7 min read6 places featuredExplore Paris

French patisserie is arguably the most technically demanding culinary discipline in the world, and Paris is where it reaches its highest expression. These are the addresses — from legendary maisons to exciting newcomers — that every pastry lover needs to visit.

The French pastry tradition rests on a paradox: the product must look effortlessly perfect while concealing enormous technical labour. A well-made croissant involves three days of work — laminating, resting, folding — before it reaches the oven. A Pierre Hermé macaron contains eleven separate components. The casual beauty of a Paris patisserie window is, in fact, the result of hundreds of hours of practice and refinement.

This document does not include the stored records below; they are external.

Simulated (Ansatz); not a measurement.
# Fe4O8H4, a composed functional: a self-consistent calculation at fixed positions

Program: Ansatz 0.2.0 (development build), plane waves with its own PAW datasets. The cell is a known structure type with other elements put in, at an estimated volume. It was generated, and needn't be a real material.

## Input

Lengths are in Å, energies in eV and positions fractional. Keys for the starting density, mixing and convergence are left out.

In 2025, the scene is split between the great maisons — Ladurée, Fauchon, Pierre Hermé — that have been defining French pastry for decades, and a new generation of pâtissiers who trained under these masters and are now opening their own shops. The newcomers tend to be less sweet, more seasonal, and more personal: you'll find flavours that reference their childhoods in Vietnam, Morocco, or Martinique.

What to try if you can only order one thing: the croissant is the acid test of any boulangerie or patisserie. It should be deeply golden (almost mahogany at the tips), flaky in the outer layers and honeycomb-soft inside, with a pronounced butteriness that doesn't tip into greasiness.

Patisserie Types: What to Know

Not all Parisian pastry shops are the same. A pâtisserie specialises in elaborate desserts — éclairs, tartes, entremets. A boulangerie-pâtisserie combines bread and pastry, and often has the best croissants and pains au chocolat. A salon de thé lets you eat your pastries on-site with coffee or tea. The addresses below span all three categories.

Best Patisseries by Arrondissement

The 6th and 7th (Saint-Germain, Invalides) have the highest concentration of top-tier patisseries. The 11th has the most exciting newcomers. The 1st (around Rue de Rivoli) has Angelina and several Ladurée addresses. The Marais (3rd–4th) has both classic salons and a new wave of Japanese-French fusion pastry.

FAQ

Q: Which patisserie in Paris has the best croissant? A: Cédric Grolet Opéra and Du Pain et des Idées are consistently ranked among the best. But the Grand Prix de la Meilleure Baguette de Paris changes yearly, and many winners also make exceptional croissants — check the current year's list.

Q: Are Paris patisseries expensive? A: Individual pastries run €4–8 at the top addresses. Croissants are €1.50–3 everywhere. A full assortment of 6 pastries to share will cost €25–40. Compared to London or Tokyo, Paris is actually good value for this level of quality.

Q: When is the best time to visit a patisserie in Paris? A: Morning (08:00–10:00) for croissants and viennoiseries — they come out fresh between 07:00 and 09:00. Afternoon (14:00–16:00) for éclairs and entremets. Avoid Mondays, when many close.

Pair your pastry tour with our best cafés guide — several cafés on that list serve pastries from the shops below. For a budget-friendly food crawl, see cheap eats in Paris. Browse all our Paris recommendations on the Paris page.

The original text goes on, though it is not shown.